Parla-CLARIN: TEI guidelines for corpora of parliamentary proceedings
1Jožef Stefan Institute, Slovenia; 2Institute of Contemporary History, Slovenia
Parliamentary proceedings (PP) are a rich source of data used by e.g. scholars in historiography, sociology, political science, linguistics, and economics and economic history. As opposed to sources of most other language corpora, PP are not subject to copyright or personal privacy protections, and are typically available on-line thus making them ideal for compilation into corpora and open distribution. For these reasons many countries have already produced PP corpora, but each typically in their own encoding, thus limiting their comparability and utilisation in a multilingual setting.

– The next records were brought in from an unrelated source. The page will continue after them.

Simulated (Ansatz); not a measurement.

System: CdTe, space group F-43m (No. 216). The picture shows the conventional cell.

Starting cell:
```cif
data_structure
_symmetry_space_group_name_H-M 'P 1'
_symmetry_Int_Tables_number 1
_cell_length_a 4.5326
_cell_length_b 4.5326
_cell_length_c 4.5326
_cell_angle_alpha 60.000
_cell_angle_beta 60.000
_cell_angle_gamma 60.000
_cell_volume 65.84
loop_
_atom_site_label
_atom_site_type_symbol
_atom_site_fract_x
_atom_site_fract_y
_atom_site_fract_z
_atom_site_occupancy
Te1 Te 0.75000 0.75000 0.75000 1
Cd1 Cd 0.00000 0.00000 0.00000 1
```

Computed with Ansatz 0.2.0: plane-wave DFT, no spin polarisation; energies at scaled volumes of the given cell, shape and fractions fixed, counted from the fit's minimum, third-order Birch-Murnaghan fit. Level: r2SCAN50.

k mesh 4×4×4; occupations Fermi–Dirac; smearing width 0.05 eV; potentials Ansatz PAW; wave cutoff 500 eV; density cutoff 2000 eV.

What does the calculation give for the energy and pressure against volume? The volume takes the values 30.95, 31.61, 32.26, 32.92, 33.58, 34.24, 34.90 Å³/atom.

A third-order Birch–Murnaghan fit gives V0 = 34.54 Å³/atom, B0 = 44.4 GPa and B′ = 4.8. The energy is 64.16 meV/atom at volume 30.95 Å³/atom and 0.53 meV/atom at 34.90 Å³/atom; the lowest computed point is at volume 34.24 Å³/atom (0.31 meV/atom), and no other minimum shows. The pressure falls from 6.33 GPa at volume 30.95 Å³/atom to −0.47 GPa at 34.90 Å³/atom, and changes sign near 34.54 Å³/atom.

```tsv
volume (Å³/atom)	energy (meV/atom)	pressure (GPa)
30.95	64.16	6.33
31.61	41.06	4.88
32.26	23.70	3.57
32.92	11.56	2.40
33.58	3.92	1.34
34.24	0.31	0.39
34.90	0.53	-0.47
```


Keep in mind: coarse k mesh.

The talk will overview current approaches to encoding PP, with a focus on TEI and TEI-like encoding and on Akoma Ntoso, a standard specifically designed for encoding PP and other legislative documents, and giving an overview of the encoding of existing PP corpora, gathered mostly from the CLARIN survey of such corpora (cf. https://www.clarin.eu/resource-families/parliamentary-corpora) and the contributions to the LREC 2018 ParlaCLARIN Workshop (cf. https://www.clarin.eu/ParlaCLARIN).
We then motivate and propose a TEI ODD (so, schema parametrisation and guidelines) for such corpora, based on the TEI module for Transcriptions of Speech. The empirical basis for the proposal is our encoding of the recently compiled 200 million token Corpus of parliamentary debates of the National Assembly of the Republic of Slovenia 1990-2018 (cf. http://hdl.handle.net/11356/1236). We distinguish encoding of metadata, including the speakers and their metadata, structure of the corpus, encoding of the speeches and notes, and linguistic annotation. This proposal will be further fleshed out at the CLARIN Workshop on Encoding Parliamentary Corpora, which takes place end of May in Utrecht, and the follow-up work on producing a CLARIN recommendation for encoding of parliamentary corpora.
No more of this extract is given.